This project outlines a data pipeline using Azure Data Factory (ADF) and Databricks for data ingestion, transformation, and processing across different storage layers: Raw, Bronze, Silver, and Gold.
-
Create a Resource Group:
- Navigate to Azure Portal
- Create a new resource group for organizing resources.
-
Create a Storage Account:
- Under the resource group, create an Azure Data Lake Storage (ADLS) account.
- Enable the Hierarchical Namespace to support directories.
-
Create Storage Containers:
- Create the following containers:
raw,bronze,silver,gold.
- Create the following containers:
-
Create an Azure Data Factory Resource:
- Set up an ADF instance within the resource group.
-
Set Up Linked Services:
- HTTP Linked Service:
- Configure it to extract raw data from an external source.
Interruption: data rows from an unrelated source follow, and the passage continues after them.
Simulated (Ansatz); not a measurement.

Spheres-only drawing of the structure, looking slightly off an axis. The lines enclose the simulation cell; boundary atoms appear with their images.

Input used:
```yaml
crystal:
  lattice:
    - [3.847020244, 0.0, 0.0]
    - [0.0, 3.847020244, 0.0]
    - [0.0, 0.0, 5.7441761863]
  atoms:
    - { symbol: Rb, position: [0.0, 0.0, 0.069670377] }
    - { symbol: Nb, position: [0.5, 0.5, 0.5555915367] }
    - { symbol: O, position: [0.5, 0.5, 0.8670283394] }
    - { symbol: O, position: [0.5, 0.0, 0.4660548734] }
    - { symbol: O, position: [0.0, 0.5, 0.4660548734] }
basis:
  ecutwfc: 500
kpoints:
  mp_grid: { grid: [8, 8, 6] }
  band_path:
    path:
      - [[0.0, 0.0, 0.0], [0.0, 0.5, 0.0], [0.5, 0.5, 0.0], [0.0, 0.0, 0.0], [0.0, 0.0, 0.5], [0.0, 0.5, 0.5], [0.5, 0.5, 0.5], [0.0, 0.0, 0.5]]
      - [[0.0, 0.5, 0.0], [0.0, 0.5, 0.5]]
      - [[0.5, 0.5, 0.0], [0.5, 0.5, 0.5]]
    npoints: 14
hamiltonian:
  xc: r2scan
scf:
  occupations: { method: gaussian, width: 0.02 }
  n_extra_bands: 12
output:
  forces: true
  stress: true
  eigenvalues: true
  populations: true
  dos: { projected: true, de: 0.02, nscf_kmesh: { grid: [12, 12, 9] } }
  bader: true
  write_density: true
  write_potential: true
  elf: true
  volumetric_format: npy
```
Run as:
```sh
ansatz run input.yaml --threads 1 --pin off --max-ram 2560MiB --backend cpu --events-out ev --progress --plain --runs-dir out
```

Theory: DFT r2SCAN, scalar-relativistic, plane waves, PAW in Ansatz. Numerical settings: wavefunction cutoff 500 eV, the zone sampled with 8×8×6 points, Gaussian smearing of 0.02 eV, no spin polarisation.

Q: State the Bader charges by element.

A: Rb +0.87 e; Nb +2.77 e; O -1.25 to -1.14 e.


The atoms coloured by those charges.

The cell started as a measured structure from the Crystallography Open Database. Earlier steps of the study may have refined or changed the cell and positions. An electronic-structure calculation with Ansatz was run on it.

- Data Lake Linked Service:
- Configure it to store the extracted raw data.
- HTTP Linked Service:
-
Create an ADF Pipeline:
- Copy Activity:
- Define source and sink connections.
- Use the HTTP linked service for data extraction.
- Use the Data Lake linked service to store the data in the Bronze layer.
- Configure dynamic parameters for file names in the
relative URL. - Configure dynamic parameters (
folder_nameandfile_name) for Data Lake storage.
- Copy Activity:
-
Implement Iteration and Validation:
- ForEach Activity:
- Create an array of folder and file names as pipeline parameters.
- Move the
Copy Activityinside theForEachloop. - Retrieve folder and file names dynamically from the loop.
- Validation and Metadata Extraction:
- Add
Validation Activity,Web Activityto fetch metadata, andSet Variable Activityto store the metadata.
- Add
- ForEach Activity:
-
Create a Databricks Account:
- Use a trial premium account for setup.
-
Connect to Admin Console:
- Provide the Microsoft Extra ID for authentication.
-
Create a Metastore:
- Only one Metastore per region is allowed.
-
Set Up Access Connector:
- Connect Databricks with Data Lake storage.
- Assign IAM roles in the Storage Account.
- Attach the access connector as a member.
-
Connect to Azure Databricks Workspace.
-
Create a Catalog and schema and External Storage for all the layers:
- Attach credentials using the Access Connector Resource ID.
-
Create an Autoloader Notebook:
- Configure it to automatically read the raw layer title cloud data streams and write to the Bronze layer.
-
Implement Silver Layer Transformation:
- Create a Silver notebook to move other data which is saved in bronze layer using ADF for each activity pipeline to Silver.
- Create a Lookup Array Notebook to dynamically fetch source and target folder names using
dbutils.widgetsandtaskValues.
-
Set Up Workflows in Databricks:
- Create an Iterative Task for the Silver Notebook.
- Use
taskValuesfor iteration and parameter passing. - Implement a Lookup Task to pass folder names to
silver_dimnotebooks. - Define a workflow to move
netflix_titlesin bronze layer to silver layer with a condition that executes only ifworkDay == 7.
- Create Delta Live Tables (DLT) Pipeline:
- Use Job Clusters instead of All-Purpose Clusters.
- Define conditions and rules for Gold Layer processing using Delta Live Tables features.
- Study Autoloader Schema Evolution to handle schema changes dynamically.
- Ensure access permissions are correctly assigned in IAM for Data Lake Storage.
- Optimize workflows to handle large-scale data efficiently.
This project establishes an end-to-end pipeline for data ingestion, processing, and transformation using Azure Data Factory and Databricks. By leveraging dynamic parameterization, automated workflows, and Delta Live Tables, it ensures efficient data processing across different storage layers.